I have a full 14TB node with 1.87TB trash and 7.82 TB “uncollected garbage” according to the earnings script. Most data is from saltlake and I have the feeling that it is mostly expired TTL data, which doesn’t get deleted.
I got a bloomfilter from that satellite today, but it only moved about 300GB to trash. I thought the bloomfilter would only leave about 10% behind? Something is seriously wrong here.
I have no “malformed database” and only 2 “bandwidthdb: database is locked” messages in my log this month.
Couple of notes. Uncollected garbage is calculated using the last reported disk usage from the satellite and the local blobs storage as calculated by the node. Both of those numbers can be off for several reasons. Satellites sometimes report incomplete data when their calculation is running behind. And there are still unsolved issues with local storage calculation because of long running used space file walkers. That last issue is expected to be resolved in v1.109. Furthermore TTL deletes can start running behind, leading to a backlog of old pieces needing to be deleted.
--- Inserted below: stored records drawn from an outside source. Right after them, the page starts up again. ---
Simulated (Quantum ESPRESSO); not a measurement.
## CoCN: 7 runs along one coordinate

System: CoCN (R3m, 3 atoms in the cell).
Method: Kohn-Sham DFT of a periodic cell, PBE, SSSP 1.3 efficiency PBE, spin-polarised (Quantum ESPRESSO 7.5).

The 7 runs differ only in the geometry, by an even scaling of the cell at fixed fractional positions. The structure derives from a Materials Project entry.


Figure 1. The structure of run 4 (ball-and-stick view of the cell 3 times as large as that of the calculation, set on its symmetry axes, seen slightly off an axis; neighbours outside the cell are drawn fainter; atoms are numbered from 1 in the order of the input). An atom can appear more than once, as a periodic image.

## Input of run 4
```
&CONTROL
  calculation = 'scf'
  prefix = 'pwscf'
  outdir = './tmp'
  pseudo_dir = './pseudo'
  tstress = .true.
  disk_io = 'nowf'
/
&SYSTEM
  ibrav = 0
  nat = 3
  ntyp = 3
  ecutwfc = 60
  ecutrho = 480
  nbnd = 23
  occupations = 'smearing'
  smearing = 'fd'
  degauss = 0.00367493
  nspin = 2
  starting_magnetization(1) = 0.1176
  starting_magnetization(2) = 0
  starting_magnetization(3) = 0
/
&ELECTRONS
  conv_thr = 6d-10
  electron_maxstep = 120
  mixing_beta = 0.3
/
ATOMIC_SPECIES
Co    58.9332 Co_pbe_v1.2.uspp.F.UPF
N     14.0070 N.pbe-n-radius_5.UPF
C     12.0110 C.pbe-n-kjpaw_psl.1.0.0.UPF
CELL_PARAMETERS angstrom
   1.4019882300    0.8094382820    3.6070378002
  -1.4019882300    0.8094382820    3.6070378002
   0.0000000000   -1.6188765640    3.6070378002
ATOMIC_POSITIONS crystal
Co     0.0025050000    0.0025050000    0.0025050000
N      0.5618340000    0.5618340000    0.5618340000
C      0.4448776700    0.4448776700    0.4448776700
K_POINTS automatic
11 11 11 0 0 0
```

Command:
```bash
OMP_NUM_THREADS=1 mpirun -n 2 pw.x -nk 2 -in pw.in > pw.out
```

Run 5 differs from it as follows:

To be clear, I think all of this still contributes to an unsatisfactory experience for node operators at the moment, though things are getting better with every new version. Clearly the heavy load plus short TTL tests were a bit of a shock to the system and the kinks are still being worked out.
How is this backlog handled after a node restart? it seems that there is no backlog on my node anymore after I restarted that node several times this month. And shouldn’t have the bloomfilter taken care of this today regardless?
If a node has files recorded in its local TTL database… perhaps that protects them from any action from bloom filters? I mean even if the node should have deleted them already… but didn’t… perhaps those files are still bloom-filter-proof?
If so, we need the node to either “catch up”… or delete those expired TTL DB entries so the filters can do their job?
(I don’t know how it works either: just talking out loud…)
The piece_expiration.db has only entries from today onwards. Older dates get deleted it seems even though the pieces didn’t get deleted. In my oppinion the entries should stay in the database until the pieces really got deleted. This all seems to be a real mess right now.
TTL removal should just resume after a restart as far as I know. From what I’ve seen bloom filters are still based on week old snapshots, meaning they won’t touch data deleted or expired in the past week. With the 30 day TTL that means a quarter of your data from Saltlake isn’t even being considered for deletion yet. The size might also still be too small. You could try looking at what size bloom filter you received.
Ah, that would make sense. The bloomfilter from today is from the 2024-07-22 snapshot.
But it seems that virtually no TTL data got deleted. The node had ~13 TB on 10/07 and now ~ 5TB. Thats exactly 8TB which should have been deleted but is still “uncollected garbage”.
The TTL data is not protected from the GC, moreover the GC is very often can move the TTL data to the trash before the expiration time. Of course, if that data was deleted by the customers before the expiration time.
See:
Your TTL DB has entries from the entire 30 days range. That looks good so far. The files that should expire in the next 2 days have been uploaded 28-30 days ago. All fine.
I love this. Now I am the owner of the software. I mean it is open source and you could fork it at any time. So that statement doesn’t make too much sense but for the record I guess I can now call me the owner of this project
Why do you think that you have an expired TTL data?
Only based on the script’s output? It’s not necessarily the expired data. Accordingly records from your TTL database, all expired data except today is already deleted.
But your node may contain the uncollected garbage.
The satellites report that I should have ~4.75TB yet there is ~14TB in the entire blobs folder. This node used to be on a half filled 6TB disk when I moved it to a 16TB disk just before the saltlake tests started. It filled within 2 weeks of the tests, so it’s safe to assume that most of the data is from the tests from saltlake.
Wasn’t there only TTL data uploaded during these tests? That’s how I come to the conclusion that most of the uncollected garbage are expired TTL pieces.
I mean, technically expired data is also uncollected garbage. It’s a shame the piece_expiration.db doesn’t list the size of pieces. If it did, I could list that separately to provide more insight.
However, I think it’s quite unlikely for such amounts of uncollected garbage to not be TTL data from the tests at this moment.
I wonder if it could be that there are scenarios where the TTL metadata isn’t there, but the pieces are. Like perhaps (incomplete) downloads that do het committed to disk, but never add the TTL record under certain circumstances. Or something in the TTL cleanup process that removes the TTL metadata without removing the files.
It might just be that TTL cleanup takes a long time, but based on my own nodes and user reports, I suspect something more is going on. Especially since @donald.m.motsinger reports that there are no old TTL records, while still having huge amounts of uncollected garbage that could only have been generated by these recent tests.
GC with insufficiently large BF’s then only compounds the problem if the backup system can’t efficiently clean up the remaining pieces.